5 Principles to Cut Through the Noise on Tax Reform | Eastern North Carolina Now

    Publisher's note: This post, by Brian Balfour, who is the is Director of Policy at the Civitas Institute in Raleigh, was originally published in the Budget & Taxes section of Civitas's online edition.

    The need to reform North Carolina's tax structure is urgent. Our state's economy continues to struggle, suffering from a 9.7 unemployment rate - fifth highest in the nation. Job and income growth in the private sector have been stagnant this decade, as we fall behind regional and national averages. The Tax Foundation ranks North Carolina as having the 7th worst business tax climate in the country.

    Indeed, tax reform, in some form or fashion, is almost assuredly coming to North Carolina in 2013. Expect the debate to be passionate and fierce. Various interest groups will advocate or criticize any changes to the state's tax structure, depending on whether they believe they will be helped or harmed. No doubt plenty of terminology like "revenue neutral," "progressivity" and "tax incidence" will accompany a bevy of numbers and statistical analyses attempting to slice and dice the reform plans. There will be countless voices wishing to weigh in, and the volume of spin will be dizzying.

    For lawmakers, it will be critical to cut through the noise and maintain focus on the basic foundation of what sound, pro-growth tax reform should look like. To do that, they should rely on a handful of guiding principles that economists from diverse backgrounds generally agree upon. These guiding principles include:

    Guiding Principles for a Sound North Carolina Tax Structure

    1. Growth Enhancing - Tax policy should be one most conducive to economic growth, job creation, opportunity and increased financial prosperity for all North Carolinians. Such a policy would encourage capital investment and make North Carolina more competitive at attracting existing businesses into the state, encouraging more new domestic businesses, and fostering expansion of existing businesses.
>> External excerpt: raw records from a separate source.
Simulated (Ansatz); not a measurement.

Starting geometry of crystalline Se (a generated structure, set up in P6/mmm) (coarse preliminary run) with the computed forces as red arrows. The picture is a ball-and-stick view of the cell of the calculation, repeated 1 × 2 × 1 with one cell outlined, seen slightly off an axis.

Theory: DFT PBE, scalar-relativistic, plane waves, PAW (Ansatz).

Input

    2. Neutrality - Economic decisions should be made for economic reasons, not due to tax considerations. North Carolina's tax structure should therefore minimize distortions to economic decisions made by households and businesses. The tax system should not favor certain industries, activities or products courtesy of short-sighted political decisions which end up harming businesses not receiving political advantages. As such, North Carolina's economy will be able to adapt and diversify in concert with an ever-changing, dynamic marketplace rather than being heavily concentrated and tied down to specific industries favored by a biased tax code.

    3. Stable - The tax structure should be designed to limit fluctuations of revenue during economic booms and busts and thus provide a more predictable source of funding for state government. Such stability will help budget writers avoid future tax rate changes and significant changes in state agency appropriations.

    4. Transparency - Tax structures should be clear, consistent and predictable. Taxpayers should be well aware of the tax burden in place and revenue estimates should be fully explained in a public manner.

    5. Simplicity - The state tax code should be easily understood by taxpayers. Compliance costs should be minimized, as should enforcement costs. A simpler tax code increases voluntary compliance and limits the incentives to engage in tax-avoidance activities.